Bailey: A Recap of National Cybersecurity Awareness MonthTuesday, November 27 2018
Last month, government and industry organizations promoted the importance of cybersecurity with National Cybersecurity Awareness Month. Here's a recap of some of the heavy-promoted safeguards to keep in mind as you address your own cybersecurity from a healthcare perspective:
- Encryption: Encryption is the conversion of electronic data into a ciphertext or coded form that is unreadable without a decryption key. The proper use of encryption can prevent unauthorized users from viewing encrypted data in a usable form and may substantially reduce the risk of compromising ePHI. HIPAA-covered entities and business associates are required to assess whether encryption is a reasonable and appropriate safeguard as a means of protecting ePHI at rest (i.e., ePHI that is stored such as on a computer’s hard drive or on electronic media) and ePHI that is electronically transmitted. See 45 CFR §§164.312(a)(2)(iv), 164.312(e)(2)(ii).
- Social Engineering: Phishing remains one of the most common and effective social engineering tactics for stealing user credentials and other sensitive information. Malicious actors send deceptive emails to users, enticing them to disclose login credentials or click links that may install malware (malicious software). The effectiveness of phishing attacks can be greatly reduced with proper training to keep information system users aware of the threats of phishing attacks and helps users identify suspicious emails. The Security Rule requires covered entities and business associates to implement security awareness and training programs for all workforce members including management. See 45 CFR § 164.308(a)(5)(i). PHA can assist you with testing your employee’s knowledge on how to identify a phishing message.
- Audit Logs: Network and system activity can be recorded and monitored with logs, which are a record of events and information pertaining to whatever device, system, or software they are monitoring. Audit logs are an important security tool that allows organizations to detect suspicious activities as they are occurring and can be used to reconstruct events that happened in the past. In order to be effective, the information contained in logs should be reviewed on a regular basis. The HIPAA Security Rule requires the implementation of audit controls, i.e., safeguards to record and examine activity on information systems that contain or use ePHI (see 45 CFR § 164.312(b)) and to regularly review records of information system activity, such as audit logs. See 45 CFR § 164.308(a)(1)(ii)(D).

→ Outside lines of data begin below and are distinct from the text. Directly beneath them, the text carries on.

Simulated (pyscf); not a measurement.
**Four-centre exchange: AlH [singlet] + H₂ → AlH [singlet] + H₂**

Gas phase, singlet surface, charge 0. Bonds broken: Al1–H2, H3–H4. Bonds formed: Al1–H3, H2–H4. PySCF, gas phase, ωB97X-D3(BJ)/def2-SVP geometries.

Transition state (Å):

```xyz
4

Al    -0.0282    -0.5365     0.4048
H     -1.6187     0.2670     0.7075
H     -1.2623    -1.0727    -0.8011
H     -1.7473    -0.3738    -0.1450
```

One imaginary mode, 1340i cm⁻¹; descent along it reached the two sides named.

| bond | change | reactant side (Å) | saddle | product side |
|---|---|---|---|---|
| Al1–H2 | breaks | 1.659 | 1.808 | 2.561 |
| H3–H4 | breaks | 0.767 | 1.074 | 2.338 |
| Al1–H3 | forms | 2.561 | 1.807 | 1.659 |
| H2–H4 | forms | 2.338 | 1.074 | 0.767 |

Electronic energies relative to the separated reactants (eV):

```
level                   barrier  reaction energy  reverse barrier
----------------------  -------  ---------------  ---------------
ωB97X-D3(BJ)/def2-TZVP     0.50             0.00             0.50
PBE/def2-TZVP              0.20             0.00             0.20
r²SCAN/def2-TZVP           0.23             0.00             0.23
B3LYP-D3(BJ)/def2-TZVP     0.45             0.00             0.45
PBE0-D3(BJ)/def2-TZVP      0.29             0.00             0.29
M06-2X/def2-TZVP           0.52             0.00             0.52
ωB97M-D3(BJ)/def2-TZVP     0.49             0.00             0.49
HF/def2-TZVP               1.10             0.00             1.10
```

- Secure Configurations: Proper configuration of network devices and software will reduce the attack surface for bad actors and greatly improve an organization’s cybersecurity defenses. The aforementioned tools – encryption, anti-malware, and audit logs – require appropriate settings in order to function as intended. If encryption safeguards are not implemented correctly and do not use the latest versions, the encryption solution may be compromised or bypassed. Anti-malware software settings determine what files or devices are scanned and how often. Maintenance and updating of malware definitions will ensure that the software is providing maximum protection. Proper log configuration is also essential to effective network defense. If logs do not collect and retain the correct data, suspicious activity may go unnoticed. Furthermore, logs should be protected against unauthorized manipulation or deletion, which is a common tactic malicious actors use to cover their tracks. These are just a few examples of network components that require proper configuration to provide effective cybersecurity defense. The configuration of firewalls, workstations, routers, servers, and other components all play an important role in minimizing the chance of security incidents. See 45 CFR §§ 164.306(e), 164.308(a)(8), 164.312(a)(1), 164.312(a)(2)(iv), 164.312(b), 164.312(c), and 164.312(e)(2)(ii).
Because electronic protected health information (ePHI) identifies individuals and includes information regarding an individual’s health, treatment, or treatment payment information, it presents a tempting target for bad actors – especially identity thieves. On the black market, ePHI is often more valuable than other types of personal data because it can be used to steal identities and commit healthcare fraud. By deploying the basic safeguards listed above, you can greatly reduce the impact of attempted cyberattacks.